The Justice Department backed the pipeline, submitting briefs this week to the Fourth Circuit appeals court supporting a motion to dismiss the appeals challenging Mountain Valley Pipeline’s right of way through Jefferson National Forest in West Virginia.

Some experts say the new law raises questions about whether Congress can limit action by the courts.

Over the past year, the Mountain Valley Pipeline metastasized from a parochial state infrastructure project to a national environmental cause — and a powerful lever in Washington negotiations.

Last summer, as Mr. Biden sought to pass landmark climate legislation, it appeared that the effort would die when Mr. Manchin withdrew his critical tiebreaking vote. Only after Mr. Biden promised to ensure that construction of the Mountain Valley Pipeline would be completed did Mr. Manchin agree to support the climate law, which pumped $370 million into clean energy spending and would reduce the nation’s planet-warming carbon dioxide by about a billion tons in 2030.

Mr. Manchin faces a potentially difficult re-election campaign next year, and pushing the pipeline to completion could help him with voters. West Virginia’s governor, Jim Justice, a popular Democrat-turned-Republican, has announced he will run for the Senate. West Virginia is a ruby red state that President Trump carried by nearly 40 percentage points in 2020. Retaining that seat is a priority for Democrats, but Mr. Manchin has not yet said if he plans to run for re-election.

The case could be headed for the Supreme Court.

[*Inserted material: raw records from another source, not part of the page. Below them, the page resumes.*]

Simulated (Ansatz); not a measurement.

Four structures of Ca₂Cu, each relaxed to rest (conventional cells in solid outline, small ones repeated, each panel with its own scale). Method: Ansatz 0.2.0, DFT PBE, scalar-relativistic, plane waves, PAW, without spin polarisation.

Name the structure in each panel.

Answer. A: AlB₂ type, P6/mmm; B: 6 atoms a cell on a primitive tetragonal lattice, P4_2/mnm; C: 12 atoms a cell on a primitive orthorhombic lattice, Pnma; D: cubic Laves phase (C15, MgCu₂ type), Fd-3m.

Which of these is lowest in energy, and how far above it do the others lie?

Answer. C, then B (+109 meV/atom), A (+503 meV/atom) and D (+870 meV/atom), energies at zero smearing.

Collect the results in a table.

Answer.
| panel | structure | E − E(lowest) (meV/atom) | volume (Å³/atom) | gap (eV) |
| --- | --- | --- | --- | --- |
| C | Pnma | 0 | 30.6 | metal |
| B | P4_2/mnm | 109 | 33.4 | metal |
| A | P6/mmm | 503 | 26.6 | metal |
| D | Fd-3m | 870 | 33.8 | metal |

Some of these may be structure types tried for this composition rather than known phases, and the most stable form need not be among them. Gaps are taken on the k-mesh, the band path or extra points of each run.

“We continue to evaluate all legal options, which include filing emergency appeals to the U.S. Supreme Court,” said Natalie Cox, a spokeswoman for Equitrans Midstream Corporation, one of the companies building the pipeline.

Some analysts predicted that if the high court were to hear the case, it would be sympathetic to the pipeline developers.

Christi Tezak, an analyst for ClearView Energy, a nonpartisan energy analysis organization, wrote in a research note on Tuesday that the pipeline’s builders “would have good chances of securing a reversal on appeal at the Supreme Court; however, that scenario would result in a longer delay of the construction restart.”